In the US, utility regulators in California are inching closer to approving time-of-use tariffs (ToU) after a three-year review of rate reforms for the state’s largest utilities Pacific Gas & Electric, San Diego Gas & Electric and Southern California Edison.
Two administrative law judges at the California Public Utilities Commission (CPUC) last week issued a Proposed Decision that supports a two-tier rate structure.
This represents a 50% reduction in the number of tiers with a 20% price differential.
The three California utilities now employ a four-tier rate structure in which customers using the most electricity pay an average of US$0.34/kWh, more than double the US$0.14/kWh average rate for residential consumers that consume the least electricity.
The judges said this would keep an incentive to conserve power but be more equitable to customers, as high-use customers are now essentially subsidizing low-use customers, reports local news source Argus Media.
The proposal also favours keeping monthly fixed charges and delaying the introduction of a new flat-fee charge of US$10 a month, which is deemed to be the most controversial aspect of the rate reforms.
On the subject of time-of-use rates, the CPUC stated that utilities must file Rate Design Window applications with the regulator by January 1, 2018 to roll-out default TOU rates in 2019 with the utilities able to propose fixed charges at that time.
CPUC commissioners said it could vote on the Proposed Decision as early as May 21, 2015.

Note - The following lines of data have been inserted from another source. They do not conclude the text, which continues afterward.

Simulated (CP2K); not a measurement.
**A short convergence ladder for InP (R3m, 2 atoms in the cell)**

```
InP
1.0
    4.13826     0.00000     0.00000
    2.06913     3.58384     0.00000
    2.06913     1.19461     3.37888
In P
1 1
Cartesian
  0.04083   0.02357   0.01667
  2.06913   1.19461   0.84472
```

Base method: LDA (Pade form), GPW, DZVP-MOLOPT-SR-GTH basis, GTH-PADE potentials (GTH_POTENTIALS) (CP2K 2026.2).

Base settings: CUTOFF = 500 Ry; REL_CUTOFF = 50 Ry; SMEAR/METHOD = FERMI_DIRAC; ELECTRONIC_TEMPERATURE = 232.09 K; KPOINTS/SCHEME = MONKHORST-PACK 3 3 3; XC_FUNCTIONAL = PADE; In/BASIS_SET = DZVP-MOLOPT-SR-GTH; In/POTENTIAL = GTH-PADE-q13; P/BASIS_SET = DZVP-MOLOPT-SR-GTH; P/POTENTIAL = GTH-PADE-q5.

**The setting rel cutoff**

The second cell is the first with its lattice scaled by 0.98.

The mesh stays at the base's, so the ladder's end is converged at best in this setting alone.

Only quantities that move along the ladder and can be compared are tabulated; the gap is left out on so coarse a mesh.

Savings from time-of-use tariffs
Making time-of-use rates the default option for residential customers could produce long-term savings by creating an incentive to shift electricity use away from times of high demand, the judges said in their proposed decision on 21 April.
State utilities regulators already use time-of-use rates as the default for industrial and commercial customers, but it has been less of an option for residential customers until the widespread adoption of smart meters that track real-time usage, said the newspaper report.
California ratepayer advocates estimates that time-of-use rates would result in 2,400MW of peak load reduction.